December 07, 2009
CONTACT: Peter Pappas
The U.S. Commerce Department's Patent and Trademark Office (USPTO) will pilot a program to accelerate the examination of certain green technology patent applications
WASHINGTON - The U.S. Commerce Department’s Patent and Trademark Office (USPTO) will pilot a program to accelerate the examination of certain “green” technology patent applications, Secretary Gary Locke announced on Monday. The new initiative, coming days before the United Nations Climate Change Conference in Copenhagen, Denmark, will accelerate the development and deployment of green technology, create green jobs, and promote U.S. competitiveness in this vital sector.

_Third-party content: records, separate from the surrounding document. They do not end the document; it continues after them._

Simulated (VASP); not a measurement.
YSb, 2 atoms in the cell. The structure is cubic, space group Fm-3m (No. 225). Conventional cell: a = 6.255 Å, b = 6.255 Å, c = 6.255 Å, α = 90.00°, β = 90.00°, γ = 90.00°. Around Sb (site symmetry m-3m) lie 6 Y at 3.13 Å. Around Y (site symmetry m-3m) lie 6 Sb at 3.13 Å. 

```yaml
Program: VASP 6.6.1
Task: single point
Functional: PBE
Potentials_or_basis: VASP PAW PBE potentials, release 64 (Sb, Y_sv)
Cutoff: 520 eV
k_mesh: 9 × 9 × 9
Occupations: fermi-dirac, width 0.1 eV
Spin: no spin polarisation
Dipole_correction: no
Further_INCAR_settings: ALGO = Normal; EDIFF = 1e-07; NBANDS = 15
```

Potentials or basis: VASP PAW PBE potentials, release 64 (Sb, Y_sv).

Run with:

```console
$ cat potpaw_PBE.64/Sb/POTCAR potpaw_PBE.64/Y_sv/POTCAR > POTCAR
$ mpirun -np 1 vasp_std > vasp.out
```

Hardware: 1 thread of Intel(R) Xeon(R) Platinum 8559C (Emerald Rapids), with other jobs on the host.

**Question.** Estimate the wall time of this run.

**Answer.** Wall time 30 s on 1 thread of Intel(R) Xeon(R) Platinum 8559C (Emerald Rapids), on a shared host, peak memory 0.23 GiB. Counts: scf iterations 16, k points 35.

“American competitiveness depends on innovation and innovation depends on creative Americans developing new technology,” U.S. Commerce Secretary Gary Locke said. “By ensuring that many new products will receive patent protection more quickly, we can encourage our brightest innovators to invest needed resources in developing new technologies and help bring those technologies to market more quickly.”
Locke announced the USPTO pilot program at a press conference with U.S. Energy Secretary Steven Chu today at the Commerce Department’s headquarters.
“Every day an important green tech innovation is hindered from coming to market is another day we harm our planet and another day lost in creating green businesses and green jobs,” Under Secretary of Commerce for Intellectual Property and Director of the USPTO David Kappos said. “Applications in this pilot program will see a significant savings in pendency, which will help bring green innovations to market more quickly.”
Pending patent applications in green technologies will be eligible to be accorded special status and given expedited examination, which will have the effect of reducing the time it takes to patent these technologies by an average of one year. Earlier patenting of these technologies enables inventors to secure funding, create businesses, and bring vital green technologies into use much sooner.
Patent applications are normally taken up for examination in the order that they are filed. The average pendency time for applications in green technology areas is approximately 30 months to a first office action and 40 months to a final decision. Under the pilot program, for the first 3,000 applications related to green technologies in which a proper petition is filed, the agency will examine the applications on an accelerated basis.
Carl Horton, Chief Intellectual Property Counsel of General Electric, hailed the new initiative.
"We hail this initiative as an excellent incentive to fuel further innovation of clean technology and a terrific mechanism to speed the dissemination of these patented technologies throughout the world,” Horton said.
Michael Sykes, an independent inventor who has spent the last 25 years working on technology to make homes more energy efficient, commented: “ All my inventions relate to energy and energy inventions pay for themselves- so speeding up the process helps me as a businessman, and helps the end user start saving.”
If successful, the USPTO will examine ways to continue and expand the initiative.